Silex Systems has discontinued its plans to build its 100MW Power Station Project after some serious deliberation regarding the RET.
This move naturally affects the Australian Renewable Energy Agency’s $75 million conditional funding for the concentrated photovoltaic power plant.
This decision of Silex Solar to discontinue the project was based on several factors. One consideration is the uncertainty surrounding the Renewable Energy Target (RET). Another factor that influenced the decision is the low wholesale electricity prices.
As a result of this drastic action of Silex Solar, the funding from the Victorian Government in the amount of $35 million will also be discontinued. The common agreement between the two parties made this move of the government possible.
Silex Solar, a subsidiary of Silex Systems stated that it is currently exploring other alternatives to continue the development of the Mildura site but on a smaller scale.
Company representatives of Silex Solar are also in discussions with the Victorian Government as well as ARENA about possible funding for its CPV (concentrated photovoltaic) ‘Dense Array’ dish technology and various possible Australian-based projects.
“There’s a number of factors, including low wholesale electricity prices and the uncertainty surrounding the Renewable Energy Target,” said Michael Goldsworthy, Silex System CEO. “They’re the two main factors,” he added.
A speculation is going around Canberra that the Prime Minister has asked for the Government review of the RET to include not just a downgrade of the target, but to completely abolish it.
Potential of Silex Solar Project
If the Silex Solar project is completed, the CPV Mildura project could produce electricity for 40,000 households. However, after years of groundwork, the project was finally shelved. Goldsworthy said that the renewable energy target presented an attractive price for renewable energy, but this advantage was adversely affected by the uncertainty with regards to the future of the policy.
The RET dictates that by 2020, 20% of all electricity must come from renewable sources. “There’s not much pressure on the market to have renewable energy in their portfolio now simply because the RET is at least going to be wound back and possibly abolished,” lamented Goldsworthy.
“…the problem we face in the 21st century in Australia is the transformation of the energy sector, and our concern with the RET, as it’s currently set now, is that it simply doesn’t work – that we’re not seeing investment in renewables behind it,” said Matthew Warren, chief executive of the Energy Supply Association. He represents electricity companies in Australia.

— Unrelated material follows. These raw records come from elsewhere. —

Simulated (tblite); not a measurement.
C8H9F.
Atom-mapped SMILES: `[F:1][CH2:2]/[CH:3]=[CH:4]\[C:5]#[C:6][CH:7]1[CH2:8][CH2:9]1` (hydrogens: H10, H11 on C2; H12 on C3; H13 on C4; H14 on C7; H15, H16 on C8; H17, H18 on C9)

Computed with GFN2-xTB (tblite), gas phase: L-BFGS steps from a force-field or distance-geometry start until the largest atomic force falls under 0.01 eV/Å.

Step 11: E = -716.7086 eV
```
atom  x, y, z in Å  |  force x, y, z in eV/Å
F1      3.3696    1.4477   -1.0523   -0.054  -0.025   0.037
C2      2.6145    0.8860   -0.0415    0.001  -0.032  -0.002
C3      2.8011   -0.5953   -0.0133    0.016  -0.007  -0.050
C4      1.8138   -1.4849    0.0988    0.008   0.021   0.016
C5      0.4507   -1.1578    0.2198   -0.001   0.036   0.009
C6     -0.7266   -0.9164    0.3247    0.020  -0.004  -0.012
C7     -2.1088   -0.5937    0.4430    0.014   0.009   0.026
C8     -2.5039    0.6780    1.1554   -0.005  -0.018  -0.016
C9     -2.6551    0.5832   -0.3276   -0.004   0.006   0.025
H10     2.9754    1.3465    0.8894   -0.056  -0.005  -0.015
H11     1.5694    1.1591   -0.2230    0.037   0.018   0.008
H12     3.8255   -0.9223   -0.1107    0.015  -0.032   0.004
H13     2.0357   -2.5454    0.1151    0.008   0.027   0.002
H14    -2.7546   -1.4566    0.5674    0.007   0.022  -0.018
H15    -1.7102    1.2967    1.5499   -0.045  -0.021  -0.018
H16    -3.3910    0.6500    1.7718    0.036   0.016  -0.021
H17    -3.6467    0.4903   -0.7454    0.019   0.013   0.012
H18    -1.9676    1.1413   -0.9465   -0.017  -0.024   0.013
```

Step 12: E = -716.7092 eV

“We’ve seen substantial changes in the conditions that the RET is operating in – falling demand, a removal of the carbon price – and that just means that we don’t see investment falling in behind the RET,” he added.
This recent dumping of the Silex Solar Mildura Project in Victoria, after all the preparatory work and activities that were expended and all the money that were spent, perfectly sums up the renewable energy situation in the country.
It seems Australia is willing to take the risk of being left behind from the rest of the world in adapting and utilizing clean energy.